The weekend trip my husband is taking to his parents’ house has snuck upon me. Suddenly it is here: my husband is packing up instead of taking our Friday date with me. I kiss my daughter goodbye in the front seat of the pickup truck, plying coloring books and her favorite toy lizard into her hands. I hold my husband and breathe him in. I can’t bear to watch them drive off; I will drive off first. My son plays inside with his Friday night babysitter and I, unsure of what to do with myself, head uptown.

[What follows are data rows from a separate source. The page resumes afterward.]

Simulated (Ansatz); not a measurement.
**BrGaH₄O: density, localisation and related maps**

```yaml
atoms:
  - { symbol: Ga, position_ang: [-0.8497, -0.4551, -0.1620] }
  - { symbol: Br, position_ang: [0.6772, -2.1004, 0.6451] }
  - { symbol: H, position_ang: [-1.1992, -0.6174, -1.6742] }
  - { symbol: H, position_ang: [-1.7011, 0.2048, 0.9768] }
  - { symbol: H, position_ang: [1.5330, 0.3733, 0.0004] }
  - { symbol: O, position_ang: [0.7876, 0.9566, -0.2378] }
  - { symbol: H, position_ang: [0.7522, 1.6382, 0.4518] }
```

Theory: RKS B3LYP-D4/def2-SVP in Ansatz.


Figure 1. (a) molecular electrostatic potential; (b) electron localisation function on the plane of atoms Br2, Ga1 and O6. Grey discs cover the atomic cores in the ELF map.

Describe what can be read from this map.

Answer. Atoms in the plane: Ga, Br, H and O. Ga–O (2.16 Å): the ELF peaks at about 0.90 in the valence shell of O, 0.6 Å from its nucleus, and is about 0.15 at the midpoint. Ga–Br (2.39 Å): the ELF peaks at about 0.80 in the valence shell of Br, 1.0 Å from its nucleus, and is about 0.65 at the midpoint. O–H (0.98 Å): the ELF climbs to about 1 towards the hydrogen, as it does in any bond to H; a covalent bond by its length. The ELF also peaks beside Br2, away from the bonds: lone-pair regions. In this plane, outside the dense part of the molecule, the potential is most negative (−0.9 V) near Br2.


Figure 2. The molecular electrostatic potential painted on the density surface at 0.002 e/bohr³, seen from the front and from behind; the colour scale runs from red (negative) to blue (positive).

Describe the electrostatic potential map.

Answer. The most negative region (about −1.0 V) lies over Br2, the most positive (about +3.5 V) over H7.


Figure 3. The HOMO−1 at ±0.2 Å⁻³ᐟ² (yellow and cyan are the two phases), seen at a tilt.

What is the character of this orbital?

I am unsettled, jittery. My two dear ones will be in a car over a mountain pass for about seven hours. I am always wanting “me time” but now that it is here, it is ringing in my ears and I can’t quiet it. I stand with the other Friday night losers in front of the New Releases section at the video store. I rent two titles; nothing complicated, dark, sexy, or depressing. Easy fare. I head downtown for Japanese takeout and a coffee. I place my dinner order then wander out on the sidewalk, unable to stand the thought of loitering in the restaurant alone, hands empty of those to hold. Coffee in hand, I walk.
Halfway down the block to peek in the fabric shop window I recognize it; fear. I am afraid if I let them go, and let myself be entirely separate, I will lose them. I will be punished for my lack of vigilance, my selfishness in being Just Me again, if only for an evening.
Naming the disquiet helps me. I know it; I am vulnerable. There is nothing I can do but release them. I will probably never be over those creepy, unsettling thoughts of car crashes or sudden illness. But I can never truly own them anyway. For a brief moment it is unbearable that I should love three beings so very much.
A couple hours later and I have returned and taken the evening bath with my son, wrapped him in PJs and quilts for bed. He misses his father. He cries in his bedroom, rattled at the loss of his daddy-bedtime routine. I miss it too.
The phone rings and I snatch it up. It’s a phone company survey. It could be my life this way; enough lonliness to fill up each and every evening.